Authorities seeing no slow down in metal theft
by Bailey Richards
HAZARD — As metal thefts continue to become a problem across the region, some thieves have begun posing a dangerous and costly threat to Perry Countians.
Last week, Perry County police officer Brad Stidham received a report that a culvert by a road in the Flat Gap community had been cut and sold in small pieces. He said that it appeared it had been cut in several places, and possibly over a long period of time.
While a culvert theft is not something officials have seen before, it is something they fear seeing more and more often.
“I expect it to happen a lot more,” said Stidham. “I think it has happened, like with this one, the location was 50 feet over the hill and you can’t even see it unless you get out and look over the head of the hill.”
Stidham said that while the high price of scrap metal can be a positive in terms of cleaning up the environment because it has resulted in people scouring creek banks and other areas for stray pieces of metal, but it has become a big problem in terms of crime.
“The price of metal is actually a good thing for getting the creeks and things clean, but at the same time it is causing a lot of thefts,” said Stidham.

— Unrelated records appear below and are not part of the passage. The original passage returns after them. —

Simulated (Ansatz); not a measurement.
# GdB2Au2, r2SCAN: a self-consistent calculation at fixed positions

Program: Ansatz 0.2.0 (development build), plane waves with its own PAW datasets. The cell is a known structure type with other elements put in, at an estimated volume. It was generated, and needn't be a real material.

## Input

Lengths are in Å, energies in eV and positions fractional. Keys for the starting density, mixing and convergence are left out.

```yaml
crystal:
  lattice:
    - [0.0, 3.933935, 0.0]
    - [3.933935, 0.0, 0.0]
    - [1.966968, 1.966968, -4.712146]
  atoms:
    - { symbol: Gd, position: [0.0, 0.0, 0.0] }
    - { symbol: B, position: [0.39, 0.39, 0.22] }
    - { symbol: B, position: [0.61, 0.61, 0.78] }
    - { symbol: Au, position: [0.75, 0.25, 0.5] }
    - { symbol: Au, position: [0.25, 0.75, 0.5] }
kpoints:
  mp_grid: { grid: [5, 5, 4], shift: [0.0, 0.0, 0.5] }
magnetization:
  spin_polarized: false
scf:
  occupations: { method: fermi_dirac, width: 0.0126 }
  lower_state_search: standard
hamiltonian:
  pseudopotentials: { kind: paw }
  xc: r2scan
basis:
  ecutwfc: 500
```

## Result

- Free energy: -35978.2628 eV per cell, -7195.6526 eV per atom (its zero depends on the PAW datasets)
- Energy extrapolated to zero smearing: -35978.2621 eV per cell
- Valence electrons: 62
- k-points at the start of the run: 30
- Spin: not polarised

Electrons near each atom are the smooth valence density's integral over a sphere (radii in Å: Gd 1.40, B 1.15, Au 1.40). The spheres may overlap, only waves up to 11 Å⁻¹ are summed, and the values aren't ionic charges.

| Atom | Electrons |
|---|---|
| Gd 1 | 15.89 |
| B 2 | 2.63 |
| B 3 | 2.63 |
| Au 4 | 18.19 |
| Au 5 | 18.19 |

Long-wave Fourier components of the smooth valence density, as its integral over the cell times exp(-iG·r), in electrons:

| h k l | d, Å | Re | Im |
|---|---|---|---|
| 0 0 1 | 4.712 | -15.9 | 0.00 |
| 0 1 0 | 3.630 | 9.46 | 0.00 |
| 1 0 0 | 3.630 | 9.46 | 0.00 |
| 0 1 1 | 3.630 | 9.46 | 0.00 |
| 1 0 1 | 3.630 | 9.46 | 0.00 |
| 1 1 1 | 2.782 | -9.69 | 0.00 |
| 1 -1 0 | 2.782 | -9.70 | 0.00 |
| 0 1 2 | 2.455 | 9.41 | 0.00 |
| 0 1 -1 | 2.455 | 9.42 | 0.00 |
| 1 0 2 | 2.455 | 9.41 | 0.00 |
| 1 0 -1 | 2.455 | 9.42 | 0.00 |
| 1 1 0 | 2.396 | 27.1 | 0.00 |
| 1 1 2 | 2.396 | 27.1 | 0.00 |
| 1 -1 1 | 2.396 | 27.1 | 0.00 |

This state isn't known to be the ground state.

He mentioned an incident that happened several months ago where someone had a Hazard city police officer’s personal vehicle towed from his home to a scrap yard. This thief would have only gotten a few hundred dollars for the metal in the car that was worth much more.
Stidham said that like this car theft, the culvert was difficult metal to scrap and required being cut with specialized tools.
“That is probably between half an inch to an inch thick, too,” said Stidham, adding that in order to disguise where the metal had come from, they suspect that it was cut in to small pieces that may only be worth a few dollars each.
“The amount of work they put into stealing, they could get a regular paying job and make more money and not work nearly as hard,” said Stidham, adding that it probably took the thief several hours for each piece, and possibly days or weeks to get as much metal as they cut. He said this is often the case with metal theft, yet it does not seem to be slowing down or stopping. “I think it probably happens a lot more than we even know.”
They have not yet made an arrest in this case, although they do have several suspects in mind, he added.